I've seen a few portfolio's with just 1 page. Which makes it appear more like an application since you can do everything without reloading the page.

There are many reasons to not do this, and listed below here are a few.

The next user who says:

that's just a useless remark.
I'll be pointing to this thread :]


Statistics
The bounce rate on Google Analytics is defined as a user coming to your site, viewing 1 page, and leaving. This measures the "quality" of the user, which is inaccurate with 1 page sites since your bounce rate will always be 100%.

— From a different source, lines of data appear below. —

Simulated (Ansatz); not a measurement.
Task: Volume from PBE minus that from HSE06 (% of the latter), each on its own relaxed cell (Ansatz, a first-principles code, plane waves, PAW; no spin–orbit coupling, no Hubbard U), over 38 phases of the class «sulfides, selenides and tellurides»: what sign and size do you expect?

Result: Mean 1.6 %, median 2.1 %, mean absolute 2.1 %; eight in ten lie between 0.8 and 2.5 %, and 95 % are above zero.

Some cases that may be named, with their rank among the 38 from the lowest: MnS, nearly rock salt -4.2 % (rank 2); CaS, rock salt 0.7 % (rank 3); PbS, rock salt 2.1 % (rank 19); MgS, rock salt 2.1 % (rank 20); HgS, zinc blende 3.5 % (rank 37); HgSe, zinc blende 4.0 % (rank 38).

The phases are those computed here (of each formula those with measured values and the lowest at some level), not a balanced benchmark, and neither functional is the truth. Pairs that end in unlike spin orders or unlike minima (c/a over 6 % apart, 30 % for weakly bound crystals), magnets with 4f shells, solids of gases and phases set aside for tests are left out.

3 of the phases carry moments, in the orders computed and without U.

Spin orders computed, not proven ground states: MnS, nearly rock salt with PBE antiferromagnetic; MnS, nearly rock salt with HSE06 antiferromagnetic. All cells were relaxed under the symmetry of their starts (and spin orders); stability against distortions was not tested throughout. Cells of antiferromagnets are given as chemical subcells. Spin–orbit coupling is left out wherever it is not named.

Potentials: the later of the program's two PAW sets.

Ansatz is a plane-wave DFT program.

What do you need to improve on your site? Usually I try to improve the pages that are viewed the most which are usually the landing page (index.php) and the portfolio page. But if it's a 1 page site, what exactly are the potential clients looking at? You'll never know with a 1 page design.


Speed
With a page design you also have to very closely watch how many graphics you have. If you have a few graphics for displaying text, one for the "Contact", another for the "About Us", and graphics showing up when you browse your portfolio slideshow you probably are downloading a ton. If the user only wanted to contact you, you've wasted bandwidth, and make it take longer for it to load on his computer which could result in the loss of a customer.


JavaScript
Typically if your using a 1 page design it won't work if JS is disabled (A few I have seen worked without JS). Just because the user does not have JS enabled does not mean they are an old browser with no JS support, some users just browse without JS enabled for security reasons. If your site does not contain non-JS support you WILL lose customers which means LOSING MONEY!

Making non-js support is not difficult. I typically put all the JS content inside one big div, and automatically I'll use CSS to hide it, then simply use jQuery to remove that class making it visible again. Then using a noscript tag. This makes it so Non-JS users will only see the noscript tags, and js users will only see the visible div.

For contact forms, simply use some server side checking which is not difficult if you can figure out the js part of it. Again use jQuery to change the onsubmit dynamically.
Testing non-js supoprt is not hard

Firefox
Chrome
IE
Safari
Opera

Conclusion
I'm not saying all 1 page designs are bad, I've seen a few rather good ones, and not saying that multi-page sites are for everybody. I am simply stating that that are good reasons not to have one, I am sure there are a few good reasons to have them as well.

This is simply my opinion on the matter, I'm not suggested multi-page sites to all, just suggesting 1 page designs have flaws, like any other type of website.

I hope you all enjoyed and learned a little bit of why a 1 page design is not always best.

Edit:
I hardly consider this an "expert article" but there was not a "articles for the rest of the losers" section.